Hobbies & fun

Crosswords, Solitaire, and Classic Games Worth Playing

Illustration of a crossword puzzle and playing cards

A reader emailed me in March to ask whether smartphone games are "okay." She'd downloaded one her granddaughter mentioned, played it for a week, and was suddenly being charged $9.99 a month for something called a "VIP Pass" she didn't remember buying. She wanted to know whether the whole category was a scam or whether some games were actually decent.

The answer is: most are dressed-up casinos. A few are genuinely lovely. Here are the ones I'd trust, the ones I'd avoid, and how to tell the difference.

Crosswords

The New York Times Crossword app is the gold standard. About $5 a month or $40 a year. Daily puzzle, all the archive going back to 1993, plus the smaller Mini and Spelling Bee. If you've done the Sunday Times crossword on paper for forty years, this is the same puzzle on a smaller screen with the same constructors.

For free alternatives, the LA Times Crossword and the Universal Daily Crossword apps both offer one free puzzle a day. The puzzles are easier than the Times but solidly constructed.

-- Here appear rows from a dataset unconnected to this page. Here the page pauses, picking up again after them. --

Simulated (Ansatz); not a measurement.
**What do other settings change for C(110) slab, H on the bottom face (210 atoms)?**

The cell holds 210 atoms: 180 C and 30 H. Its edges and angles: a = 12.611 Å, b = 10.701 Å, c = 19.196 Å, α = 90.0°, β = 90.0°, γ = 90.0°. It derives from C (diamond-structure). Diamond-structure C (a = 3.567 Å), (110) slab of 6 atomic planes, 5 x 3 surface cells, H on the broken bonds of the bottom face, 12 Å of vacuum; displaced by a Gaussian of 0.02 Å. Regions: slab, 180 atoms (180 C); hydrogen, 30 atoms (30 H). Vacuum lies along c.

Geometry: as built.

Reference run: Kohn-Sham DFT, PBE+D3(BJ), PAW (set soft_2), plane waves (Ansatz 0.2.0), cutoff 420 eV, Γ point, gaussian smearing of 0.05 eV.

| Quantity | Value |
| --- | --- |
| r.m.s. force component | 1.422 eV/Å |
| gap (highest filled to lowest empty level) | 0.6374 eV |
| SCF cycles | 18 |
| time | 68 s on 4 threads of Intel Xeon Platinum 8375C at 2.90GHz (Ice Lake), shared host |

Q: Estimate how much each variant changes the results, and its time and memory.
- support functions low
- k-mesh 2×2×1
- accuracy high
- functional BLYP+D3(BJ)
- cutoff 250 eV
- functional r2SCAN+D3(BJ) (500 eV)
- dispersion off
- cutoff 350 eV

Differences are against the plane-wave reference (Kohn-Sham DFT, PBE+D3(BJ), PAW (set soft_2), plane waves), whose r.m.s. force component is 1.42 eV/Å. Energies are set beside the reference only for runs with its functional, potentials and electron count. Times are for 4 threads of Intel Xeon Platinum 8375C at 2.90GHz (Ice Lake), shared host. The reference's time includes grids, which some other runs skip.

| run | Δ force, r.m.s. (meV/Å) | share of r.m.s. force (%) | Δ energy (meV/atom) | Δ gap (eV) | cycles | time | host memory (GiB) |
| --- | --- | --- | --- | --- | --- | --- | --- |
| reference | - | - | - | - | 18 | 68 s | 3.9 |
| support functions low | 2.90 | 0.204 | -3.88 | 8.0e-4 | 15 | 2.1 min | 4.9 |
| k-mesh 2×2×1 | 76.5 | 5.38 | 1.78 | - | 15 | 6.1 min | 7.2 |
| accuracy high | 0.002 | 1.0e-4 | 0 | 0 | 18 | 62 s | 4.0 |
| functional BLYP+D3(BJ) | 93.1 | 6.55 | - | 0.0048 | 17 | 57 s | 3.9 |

For variety, Crosswords With Friends and Daily Themed Crossword are pleasant casual options. Be careful with the in-app currency systems on these — they want you to buy "hint coins" that you don't need.

Solitaire

The honest answer here is that most solitaire apps are stuffed with so many ads that the game is a chore. The exceptions are worth knowing.

Microsoft Solitaire Collection is free, ad-supported, with the option to pay $20 a year to remove the ads. Same Klondike, FreeCell, Spider, TriPeaks, and Pyramid games you've played for years. If you grew up with the Windows version, this is essentially the same product.

For iPhone specifically, "Solitaire" by Brainium Studios is what I recommend. Clean interface, reasonable ads, an option to pay once for premium and never see them again.

Avoid any solitaire app that has "Cash" or "Win" in the name. These are gambling apps in disguise — you play solitaire, the app says you can win prize money, you can't unless you pay in first. Skip them entirely.

Mahjong, Sudoku, and word puzzles

Mahjong: the version by Mobilityware (the Solitaire company) is reliable. Match pairs of tiles to clear the board. Soothing. Free with ads or $5 to remove them.

Sudoku: the New York Times Games app includes Sudoku alongside the crosswords. For a free alternative, "Sudoku.com" by Easybrain has a clean interface and isn't aggressively monetized.

Word puzzles: Wordle (the original, now owned by the Times) is free in a browser at nytimes.com/games/wordle. The app version comes with the broader Games subscription. Other lovely free word puzzles include Wordament and the daily Spelling Bee.

What to avoid, in plain language

Any game that asks for your credit card before you've played a single round.

Any game that says "this game contains gambling-style features" in the fine print on the App Store page. These are usually slot-machine games dressed up as something else.

Any game with "VIP" or "Premium Pass" recurring subscriptions that you didn't explicitly seek out. The reader's $9.99 surprise was almost certainly this pattern.

Any game that uses the words "free" but requires watching a 30-second ad to do anything. These are unwatchable.

Games with names that mimic real brands — "Solitaire Cash," "Spider Solitaire VIP," anything with random capitalizations or numbers — are usually clones designed to confuse you.

The check before you install

Before installing any game, scroll down on the App Store or Play Store page to the section labeled "In-App Purchases" (Apple) or "Contains ads / In-app purchases" (Google). If you see a long list with prices like "$9.99," "$19.99," "$49.99," "$99.99" — the game's business model is selling those purchases, and the game is designed to make you want them.

Games that are honestly one-time purchases ("$3.99 to remove ads forever") or honestly free ("ad-supported, no in-app purchases") are the safer bets. The free-but-with-ten-different-subscription-tiers games are the trap.

How to cancel a subscription you didn't mean to start

If you've already done what the reader did, here's the fix.

iPhone: Settings → tap your name at the top → Subscriptions. The list shows every active subscription, including the games. Tap the one you didn't mean to start, scroll to the bottom, tap Cancel Subscription.

Android: Open the Play Store → tap your profile photo → Payments & subscriptions → Subscriptions. Same list. Tap to cancel.

If the subscription has already charged you and you want a refund, both Apple and Google have a "Report a Problem" link on the original purchase receipt email. The success rate is moderate — usually about 50/50 for accidental subscriptions. Worth trying.

The version of games that's good

My mother plays the daily Times crossword on her iPad every morning with her coffee. She's been at it for three years. The puzzle costs her about $40 a year. She does the Spelling Bee after, also through the Times Games app, also included.

That's the version of phone games that's worth doing. A small daily ritual, a real intellectual exercise, a fair price, no manipulation. The slot-machine-with-a-cartoon-frog version of phone games exists in the same App Store but is a different category entirely. Stay on the right side of the line and the games are genuinely pleasant.